The blog and wiki combo
At a very high-level, blogs and wikis are just both ways of helping me get my thoughts in some kind of order, one way or another. They both happen to be forms [[hypertexting]].
Blogs as thinking out loud and conversations (also with oneself). Wiki as its accumulated residue.
---Ton Zylstra (The Blog and Wiki Combo)
The lines between the two are blurry, but generally I think the blog is for streams of thoughts and discussion, and the wiki is (supposedly) the distillation and crystalisation of those. We'll see - the more I'm exploring, the more I'm finding the two are interwoven and overlapping.
- process - weblogs are good to keep track of ideas unfolding; datestamp and preserving the original are important
- outcome - wikis are good for (collaborative) working on integrating, refactoring and connecting ideas
- connection between these two is essential - I'd like to see how bits of weblog posts turn into something more tangible
– Mathemagenic: learning and KM insights - Tuesday, June 08, 2004
Martin Fowler calls the blog and wiki combo his [[bliki]].
[[The Garden and the Stream]]
[[Stock and flow]]
How do they interlink?
Ultimately blogs and wikis are not either stock or flow to me but can do both. Wikis also create streams, through recent changes feeds etc. Over the years I had many RSS feeds in my reader alerting me to changes in wikis. I feel both hemmed in by how my blog in its setup puts flow above stock, and how a wiki assumes stock more than flow. But that can all be altered. In the end it’s all just a database, putting different emphasis on different pivots for navigation and exploration.
In this sense, perhaps the terms wiki and blog are unhelpful, in that we have preconceptions about what each can and can't do.
Wiki and blogs have two different cultures, two different idioms, two different sets of values.
And the real magic trick is to put them both together. To keep the ball bouncing with your [[flow]]—to maintain that open channel of communication—while you work on some kick-ass [[stock]] in the background. Sacrifice neither. The hybrid strategy.
Twitter and Facebook are all flow and no stock.
The actuality of what I post where and when (and why) is still a bit fluid.
At first I saw the blog as being the more ephemeral of the two, the stream of consciousness, and the wiki being where thoughts go when they are fully baked. But that has not been entirely the case so far. Some things I will actually write first in my wiki, completely undercooked, and shortly afterwards post to my blog timeline once I’ve thought it through a bit more in (almost) privacy.
At the moment I think I see the wiki as being ‘the bits that I want to keep’ long-term, and the blog as being ‘the thoughts that I want to share’ in the here and now. I might piece some thoughts together on the wiki, then share them via the blog for interaction, and then polish up the thoughts on the wiki based on what I’ve learned. For me (at the moment) the blog is social and interactive, the wiki is (publicly…) private and introspective.

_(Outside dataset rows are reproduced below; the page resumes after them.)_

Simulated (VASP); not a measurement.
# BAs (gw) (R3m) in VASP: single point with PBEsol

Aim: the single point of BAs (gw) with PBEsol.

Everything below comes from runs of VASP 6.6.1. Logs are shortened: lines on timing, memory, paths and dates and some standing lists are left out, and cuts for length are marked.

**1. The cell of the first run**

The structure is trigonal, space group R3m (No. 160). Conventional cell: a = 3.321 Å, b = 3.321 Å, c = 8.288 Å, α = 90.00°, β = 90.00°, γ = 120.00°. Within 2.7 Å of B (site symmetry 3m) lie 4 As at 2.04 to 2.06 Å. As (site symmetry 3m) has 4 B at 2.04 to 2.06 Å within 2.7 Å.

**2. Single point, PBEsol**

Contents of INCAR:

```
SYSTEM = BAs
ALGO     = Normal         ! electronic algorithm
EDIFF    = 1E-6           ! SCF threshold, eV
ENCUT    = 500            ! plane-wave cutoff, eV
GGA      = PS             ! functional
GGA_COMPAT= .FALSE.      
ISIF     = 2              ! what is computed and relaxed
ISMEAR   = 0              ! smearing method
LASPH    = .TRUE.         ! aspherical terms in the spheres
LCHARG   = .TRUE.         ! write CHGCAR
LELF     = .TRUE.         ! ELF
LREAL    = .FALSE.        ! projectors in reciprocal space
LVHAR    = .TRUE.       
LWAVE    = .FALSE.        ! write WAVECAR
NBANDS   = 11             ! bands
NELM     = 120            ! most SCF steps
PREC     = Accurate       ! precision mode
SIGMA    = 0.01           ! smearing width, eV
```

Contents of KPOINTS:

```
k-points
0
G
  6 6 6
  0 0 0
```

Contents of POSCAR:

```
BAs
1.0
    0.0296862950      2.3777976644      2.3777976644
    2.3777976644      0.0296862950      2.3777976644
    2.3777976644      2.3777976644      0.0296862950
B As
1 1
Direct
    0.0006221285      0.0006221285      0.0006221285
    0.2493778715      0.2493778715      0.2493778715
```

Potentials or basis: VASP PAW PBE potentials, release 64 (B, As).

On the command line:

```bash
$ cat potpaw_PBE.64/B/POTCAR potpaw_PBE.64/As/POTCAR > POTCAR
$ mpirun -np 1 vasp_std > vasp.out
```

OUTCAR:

The main technical distinction at the moment is that I expect to edit the text on the wiki, whereas I generally never go back and edit the text of things I’ve posted to my stream (other than fixing typos, links, etc). I'll 'edit' the ideas that are on my stream, for sure. But that's by posting a new item to the stream, not editing the text of something previous. So a thought I had a year ago could be quite out-of-date a year later. I’m partly tempted to go the route of automatically making timeline posts older than X months become private.
Maybe I should think of them both as my commonplace book, taken together.
[[My process]]
Thinking of blogs vs. wikis to support thinking. For me blogging is easier - it shows how ideas unfold over time and somehow I don't have a problem when I create new page (I do think twice in wikis - because it increases navigation mess). Blogging is also about permalinking and hypertexting half-baked ideas…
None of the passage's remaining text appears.